The KatoAnon Commentaries

The product of a bored and stifled brain. This is my creative refuge, the place I can safely say, "oh, well, joke 'em if they can't take a fuck."

Monday, October 31, 2011

Monday Mega-Edition Vol. XXX

Breaking photo spread exclusive!
MIA HT spotted canoodling with Chatter Chicks!
Jeff City Council candidate is almost like Mike!

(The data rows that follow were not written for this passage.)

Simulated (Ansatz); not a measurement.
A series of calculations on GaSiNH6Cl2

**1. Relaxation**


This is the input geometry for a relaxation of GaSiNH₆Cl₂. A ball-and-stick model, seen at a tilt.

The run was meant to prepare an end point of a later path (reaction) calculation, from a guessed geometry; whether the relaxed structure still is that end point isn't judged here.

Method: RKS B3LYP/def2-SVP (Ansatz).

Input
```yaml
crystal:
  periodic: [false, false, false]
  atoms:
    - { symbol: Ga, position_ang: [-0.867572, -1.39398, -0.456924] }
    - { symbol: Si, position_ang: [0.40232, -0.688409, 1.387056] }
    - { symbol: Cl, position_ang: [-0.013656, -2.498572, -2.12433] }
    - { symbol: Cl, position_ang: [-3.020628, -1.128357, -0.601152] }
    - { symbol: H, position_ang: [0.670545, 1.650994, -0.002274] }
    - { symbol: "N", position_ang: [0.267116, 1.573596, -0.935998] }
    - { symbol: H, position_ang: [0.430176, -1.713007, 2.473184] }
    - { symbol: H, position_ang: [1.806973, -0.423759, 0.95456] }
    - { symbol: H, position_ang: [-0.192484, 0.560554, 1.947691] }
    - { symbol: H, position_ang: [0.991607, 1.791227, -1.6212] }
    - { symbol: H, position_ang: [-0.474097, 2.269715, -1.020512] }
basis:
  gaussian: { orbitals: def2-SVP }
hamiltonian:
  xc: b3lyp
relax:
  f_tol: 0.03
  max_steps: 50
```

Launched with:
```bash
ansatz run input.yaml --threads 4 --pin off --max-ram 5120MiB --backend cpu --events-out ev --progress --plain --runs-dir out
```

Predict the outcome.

But first this musical interlude




And...

Monday Shop Talk with Dave Hampe

We are constantly crunching the vast amount of data that flow into our newsroom, particularly traffic sources. There's been an upswing of page views in the past few weeks, but it is in no way related to any content of a local nature. Rather, it turns out that having things like this:




















is great for page views. That is because hot+construction+worker is a rather popular search. It made the top three this week.


HT spotted at local social hotspot







and he's not alone!










It was a little drafty.


Alan and Mike got their backs.

Chopper presents HT to the queen as Jack Kennedy looks on.

"That shoulder seemed a little tense," said whatsherface.




CITY COUNCIL CANDIDATE proves she is JUST LIKE MIKE!







...As in









 Michael Jordan!

Mike does a better job keeping a straight face.


Very important to note the feet in this picture are cut off. Candidate really had her feet positioned perfectly like Mike's according to our reporter.




Now give me some candy!

Friday, October 28, 2011

Breaking: World Lipstick Market Crashes



Lipstick sales plunge on question of legal risks

PARIS -- World cosmetic markets were rattled as news of an increased risk of indictment from use of the product surfaced earlier this week.

Jeffersonville Mayor Tom Galligan of the United States explained in an interview on Thursday that grand juries indict people because of the color of their lipstick. Panic quickly spread with several cities reporting lipstick and other cosmetics being dumped in rivers and streams. Several small communities in the UK held lipstick burnings to prevent their citizens from being charged with voter fraud.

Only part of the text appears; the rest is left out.